I personally bought one of these machines in about 1988 when they were being flogged off cheap at Dixons. I remember buying it from the Ashton-Under Lyne, Tameside branch and using it for college work with BBC basic and a Citizen 80 col colour dot matrix printer. I think I paid £200 for it!
I bought almost everything I could for it. Every edition of the Einstein User magazine, the Speculator (Spectrum Emulator), a microswitched joystick, oodles of games and application discs, but I never had the colour/mono monitor!
Foolishly I gave it all away because I had (at the time) outgrown it, or got bored with anything other than PC’s.
Now I have it back in my life again! 🙂
Tatung Einstein – A ‘brief’ history – There is not really much available online about it’s life in the 80s!
The text below is taken from various web sites related to the Einstein – I have trawled ‘The Way Back Machine’ for old cached web sites for information! (If its wrong … don’t blame me!)
Early development of the Tatung Einstein took place at Tatung UK’s technical laboratory in Bradford (West Yorkshire) before production began at its factory in Telford.
They produced a large, very well built, reasonably priced (for the specification) machine using the very popular Z80A processor running at an impressive 4MHz, supported by an equally impressive 80K of RAM, of which a generous 16K was devoted solely to the display.
Outputs to TV and RGB were provided, along with standard serial and centronics printer ports, two joystick connectors and the “Tatung Pipe” which directly accessed the 8-Bit data bus.
Tatung Einstein TC01
The Tatung Einstein was an 8-Bit home computer produced by the Taiwanese corporation Tatung. It was aimed primarily at the small busines market and was never marketed as a classic gaming machine.
The system also included a built-in 3″ disk drive, with space for a second optional drive – a very impressive package built in a large case with a sunken top case for the monitor to stand in.

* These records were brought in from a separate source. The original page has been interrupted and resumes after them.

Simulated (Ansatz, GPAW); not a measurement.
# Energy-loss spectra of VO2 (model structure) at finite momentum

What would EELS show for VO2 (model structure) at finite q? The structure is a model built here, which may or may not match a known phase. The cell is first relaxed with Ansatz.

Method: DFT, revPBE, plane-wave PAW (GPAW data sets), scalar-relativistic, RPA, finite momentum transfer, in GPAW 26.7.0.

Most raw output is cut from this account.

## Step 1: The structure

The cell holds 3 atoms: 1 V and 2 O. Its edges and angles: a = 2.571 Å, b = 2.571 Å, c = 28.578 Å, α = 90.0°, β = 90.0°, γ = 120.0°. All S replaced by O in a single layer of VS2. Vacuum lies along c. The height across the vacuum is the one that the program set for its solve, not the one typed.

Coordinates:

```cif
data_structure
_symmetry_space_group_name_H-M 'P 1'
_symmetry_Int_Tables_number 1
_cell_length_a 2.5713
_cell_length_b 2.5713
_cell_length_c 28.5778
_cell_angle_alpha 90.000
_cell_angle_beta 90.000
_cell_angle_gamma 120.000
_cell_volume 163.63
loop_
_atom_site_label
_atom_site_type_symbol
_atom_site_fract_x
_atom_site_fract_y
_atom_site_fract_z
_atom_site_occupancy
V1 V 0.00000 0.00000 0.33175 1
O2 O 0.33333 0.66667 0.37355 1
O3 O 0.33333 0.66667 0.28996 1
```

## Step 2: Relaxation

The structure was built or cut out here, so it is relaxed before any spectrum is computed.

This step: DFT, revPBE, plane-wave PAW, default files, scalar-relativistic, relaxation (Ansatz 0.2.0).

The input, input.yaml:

It was more expensive than most of its rivals, and really lacked an obvious niche market other than technically advanced home programmers (it was suitable for people fluent in machine code and ‘binary load lifters’).
Most 8-bit games were written on Einsteins then ported across to Spectrum Amstrads BBC. The irony is that these were used to develop software for the C64 and Sinclair!!
There is a quote on another site speaking to the idea that at some time or other just about every game developer in the Northwest of England was using one of these to develop stuff for other computers, connecting up cables for the C64 and Amstrad, then readying software on those devices to make them receive the code as the target system. The Einstein contributed enormously to the UK game development industry.